Mary Holmes Seminary/College
Jackson and West Point, Mississippi
1892-2005
E-Travel
The 1925-26 catalog is available through the University of Southern Mississippi archives. E-Yearbook has the 1976 Eagle. Issues of Home Mission Monthly with articles about Mary Holmes Seminary are available on HathiTrust. HBCUStoryteller has a short history of Mary Holmes Seminary and College online. Mary Holmes College has an active alumni association with a website.
History
Mary Holmes Seminary was created to provide for a “Christian education of colored girls.” Its three departments were literary—to teach grammar, great literature, and things necessary for the ordinary business of life—musical, and industrial.
Founders were the Reverend Mead Holmes and his daughter Miss Mary E. Holmes (above, right). They were sponsored by the Board of Missions for Freedmen of the Presbyterian Church. The school was named for Mary D. Holmes, the wife and mother of the founders. It opened in Jackson, MS in fall 1892 with 90 students.
The 1925 catalog shows a student body of 193, taught by a faculty of 12. There was a small preparatory department, a three-year grammar course and a four-year normal/scientific course. All courses had a Bible component. Upper normal courses had Latin, higher mathematics, business, and domestic science components. Requirements for a teaching certificate included three years of vocal music and two years of piano.
In 1932 Mary Holmes Seminary became co-educational with a focus on preparing teachers. In 1959, it became an open admissions community college under the name Mary Holmes Junior College. Ten years later it became independent of-- but still affiliated with-- the Presbyterian church, dropping the word “Junior” from its name.

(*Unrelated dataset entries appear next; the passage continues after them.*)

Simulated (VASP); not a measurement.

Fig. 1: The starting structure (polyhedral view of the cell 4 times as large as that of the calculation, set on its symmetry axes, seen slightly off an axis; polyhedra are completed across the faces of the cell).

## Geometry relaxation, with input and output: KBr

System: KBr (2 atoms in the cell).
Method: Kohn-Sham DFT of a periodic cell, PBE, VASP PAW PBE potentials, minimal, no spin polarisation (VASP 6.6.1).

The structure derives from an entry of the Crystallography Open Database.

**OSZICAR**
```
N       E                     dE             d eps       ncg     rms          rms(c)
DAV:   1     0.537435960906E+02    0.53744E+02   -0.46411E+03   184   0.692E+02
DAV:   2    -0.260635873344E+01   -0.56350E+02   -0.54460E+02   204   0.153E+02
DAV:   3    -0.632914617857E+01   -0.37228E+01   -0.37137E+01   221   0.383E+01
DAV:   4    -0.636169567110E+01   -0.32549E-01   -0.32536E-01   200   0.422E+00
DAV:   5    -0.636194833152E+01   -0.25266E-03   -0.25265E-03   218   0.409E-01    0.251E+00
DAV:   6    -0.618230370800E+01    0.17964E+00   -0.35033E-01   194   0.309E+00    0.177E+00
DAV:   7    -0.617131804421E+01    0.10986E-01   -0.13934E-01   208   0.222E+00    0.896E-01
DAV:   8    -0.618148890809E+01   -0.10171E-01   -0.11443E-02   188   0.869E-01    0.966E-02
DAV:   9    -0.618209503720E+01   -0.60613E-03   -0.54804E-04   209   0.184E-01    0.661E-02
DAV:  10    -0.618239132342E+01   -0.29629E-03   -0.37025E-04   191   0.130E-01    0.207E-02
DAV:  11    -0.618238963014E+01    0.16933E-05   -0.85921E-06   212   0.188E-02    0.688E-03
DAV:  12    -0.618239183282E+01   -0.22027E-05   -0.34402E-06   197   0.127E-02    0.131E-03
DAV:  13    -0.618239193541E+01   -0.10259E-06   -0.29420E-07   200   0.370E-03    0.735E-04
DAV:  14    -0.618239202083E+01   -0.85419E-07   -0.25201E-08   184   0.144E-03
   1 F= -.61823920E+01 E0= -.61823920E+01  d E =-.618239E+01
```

The 1976 Eagle shows a two-year college of 360 students. With the exception of 11 students from Illinois, almost all were from Mississippi or a neighboring state. Students had four social organizations—Afro Men, Cocoa Phi Cocoa, Pamoja and Tan Phi Cocoa. M.H.C. had an ROTC unit, a college choir, a yearbook staff, the Mary Holmes Players, and two academic organizations. The five most popular majors for M.H.C. Sophomores were social science, elementary education, business administration, physical education, and secretarial science.
The college began to struggle in the 1970’s. HBCUStoryteller notes, “Unable to attract adequate money, administrators, faculty or students, Mary Holmes College lost its accreditation by the Southern Association of Colleges and Schools in 2002." It offered its last class in 2003 before pursuing bankruptcy.
1911 Normal school graduates. Image from Home Mission Monthly. https://babel.hathitrust.org/cgi/pt?id=mdp.39015068467680;view=1up;seq=15. Accessed 5-13-2018
Bricks and Mortar
Mary Holmes College went through four main buildings in its 113-year history. The initial building at Jackson burned in 1895. The first building at West Point, built in 1897, burned in 1899. Its replacement, dating from 1900, was built on the same foundation. The catalog describes it as a brick structure measuring 200 by 142 feet. It contained three stories over a “light and Airy basement.” With 110 rooms, it could accommodate 200 students.
That building also burned in February of 1939 and was replaced in 1940. Called the Mead Holmes Administration Building, the replacement was a two and one-half story frame structure over a brick basement. It appears to have been built also on the old foundation with the distinctive L shape.
In 1991 Mary Holmes Junior College Historic District was placed on the National Register. After the college closed, the campus was ultimately sold to Community Counseling Services, which renovated some buildings. The decaying Administration Building was razed in July of 2017.
Mead Holmes Administration Building in 2014. Image by Jennifer Baughn of Mississippi Department of Archives & History. https://www.apps.mdah.ms.gov/Public/prop.aspx?id=5014&view=facts&y=728. Accessed 5-12-2018
Sports
Teamname: Eagles
Colors: Purple and White
College football Data Warehouse shows a dozen football games for Mary Holmes College between 1940 and 1962. But as Dr. Roger B. Saylor shows, records for small black schools are notoriously “sparse and incomplete.” Six of those twelve games listed were against neighboring Okolona Industrial College.
In 1962 newspapers show that Mary Holmes played basketball as a member of the Southern Intercollegiate Junior College Conference of HBCU schools in Mississippi, including Okolona, Utica, Prentiss, Campbell, Coahoma, Harris, Tougaloo, and Natchez.
The 1976 Eagle shows three sports—men’s and women’s basketball and baseball.